From brief to campaign—the creative process
A thoroughly researched, strategy-backed and informative campaign brief leads to creativity unfettered.
As with all other creative endeavors, the creative process for brand campaigns is ultimately amorphous because different creatives utilize myriad approaches and techniques in their craft. Yet from the outside, there’s often a perceived tension between caricatures of client requirements and rigidity and creatives’ revulsion against anything short of 100% pure, uncut freedom.
But it’s crucial to establish that successful brand campaigns—especially those that cause the biggest splashes and longest-lasting ripples—aren’t serendipitous. They’re firmly rooted in brand strategy informed by a wealth of research, deep knowledge of a target audience and an understanding of how the brand solves that audience’s problem.
Creative briefs—guardrails and contracts
Let creatives be creative and embrace all their instincts, impulses and everything from those sudden bursts of inspiration that overcome mental blocks while on midday walks to the bodega down the block to those batshit crazy ideas that emerge from caffeine- and stress-induced hazes at 2 a.m. (which they’re convinced no client will ever run with but it just seems to fit and they can’t resist).
No argument here.
And that’s precisely why creative briefs are so important.
As the contract between the client and the creative department, the brief functions as a set of guardrails or a compass providing orientation. By collating brand strategy, the target audience (and brand believers), the broader cultural landscape, the audience’s problem, the solution to it, the main creative line and what finished work needs delivering, the brief establishes the campaign’s five W’s of “who, what, where, when and why.”
But it leaves the sixth—“hoW”–wide open.
Post-brief and the creative kickoff
Once the brief is finalized, the fun (and a fair bit of mentally exhausting work) begins.
It’s also where clients finally begin seeing the true impact of the enormous effort thrown behind research, statistical analysis, psychographics, their swarming and co-creation. There’s growing understanding and feeling of continual progress all along that path—but campaign creation, design and other creative endeavors are where those efforts begin paying off tangibly. Everyone involved (especially the swarmers and co-creators) can see, touch and feel their own contributions.
And who doesn’t get excited when they see their contributions brought to life? The enthusiasm and connection involved with shared creation is contagious.
Creative territories
The creative team first delivers that experience through the campaign’s “creative territories” (or “creative platforms”).
Creative territories are campaign iterations that fall under the overarching campaign’s umbrella (most importantly, the main creative line or key idea encapsulating it). They leverage strategy-informed tactics and experiential ideas that ladder up to the overarching campaign. Each territory should include elements like:
- Its own hero line
- A short (three to five sentence) write-up of its core idea or essence
- Tonal examples
- Visual and conceptual standpoints
- Supportive messaging
- (Loose) art direction
And creating these territories requires close collaboration between the creative team and others (e.g., media, customer experience). That way, the creative team ensures the campaign’s alignment with brand strategy never strays regardless of how unconventional or outlandish they get.

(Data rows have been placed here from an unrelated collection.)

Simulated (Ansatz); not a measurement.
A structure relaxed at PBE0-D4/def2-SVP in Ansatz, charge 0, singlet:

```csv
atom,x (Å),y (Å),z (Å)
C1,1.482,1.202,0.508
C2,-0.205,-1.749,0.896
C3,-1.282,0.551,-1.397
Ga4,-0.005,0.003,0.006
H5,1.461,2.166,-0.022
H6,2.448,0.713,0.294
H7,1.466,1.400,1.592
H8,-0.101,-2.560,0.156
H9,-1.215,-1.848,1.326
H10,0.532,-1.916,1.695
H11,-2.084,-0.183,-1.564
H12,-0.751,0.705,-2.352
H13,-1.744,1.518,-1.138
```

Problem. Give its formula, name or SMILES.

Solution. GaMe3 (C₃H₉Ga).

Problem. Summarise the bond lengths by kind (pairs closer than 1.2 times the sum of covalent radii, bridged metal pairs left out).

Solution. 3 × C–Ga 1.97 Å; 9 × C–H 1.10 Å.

The creative team can arrive at any number of destinations, but as long as the brief, brand strategy, brand believers and research remain their guides, they’ll never get lost. Every one of those destinations is “right.”
Creating a campaign playbook
After campaign territories receive final go-ahead, they can be collected in a “campaign playbook.” This is a tool that enables clients (or other partners) to activate the campaign themselves. Perhaps they’re looking to introduce new messaging that still aligns with the campaign, launch the campaign through a different channel or target another audience segment.
With the campaign playbook, unlimited activations become accessible.
Blank page terror
From a creative’s perspective, the post-brief kickoff is among the most conflicting—simultaneously filled with excitement and open-ended possibilities as well as the daunting task of producing work that lives up to the brief, everyone’s prior contributions and client expectations.
Blank pages loom large when racking the brain for ideas.
That’s why those involved in the creative process need to find comfort in the uncomfortable. And when they get stuck, leaning further on the creative brief as the campaign’s foundation and collaborating with others for fresh perspectives can help ground the process, maintain progress and instill confidence.
Filling the blank page
Just like every phase leading up to the contract-establishing creative brief, co-creation among a team is essential to filling the blank page. Ideas come from everywhere, and true team collaboration between the art director, writer and everyone else involved enables creativity to bloom.
But that collaboration also hinges on the creative team’s understanding of and (reasonable) respect for each others’ processes—their individual and the group’s “hoWs.” Every creative team works a little differently when getting hands-on in the process, and it’s the team director’s responsibility to ensure they play to their strengths, support each other and approach the work in a way that feels right.
Convergent and divergent approaches to creation
Generally, one tried-and-true way to kickstart the team’s creative process is to leverage convergent and divergent thinking.
The former might involve an in-person session where everyone throws out every idea that pops into their head to see what sticks by the end of the day—and then take those ideas and flesh them out further. The latter might send everyone off to sit with the brief for a day or two and see what they come up with on their own before coming back together with a roundtable session.
Ultimately, the order of convergent and divergent thinking doesn’t matter outside of what best fits the creative team and the given project (assuming there’s no time-dependent restrictions.)
Again, the “hoW”—regarding both the creative process and the campaign itself—remains wide open.
The brief-enabled balance between directed strategy and open creativity
With a strong brief establishing the contract between clients and creative teams, the creative process of building campaigns retains a firm adherence to brand strategy while embracing unlimited possibilities. And with the amount of research, statistical analysis, psychographics, swarming and co-creation that go into brand strategy, understanding brand believers and building the brief, wherever—and hoWever—the creative process reaches its destination is worth exploring.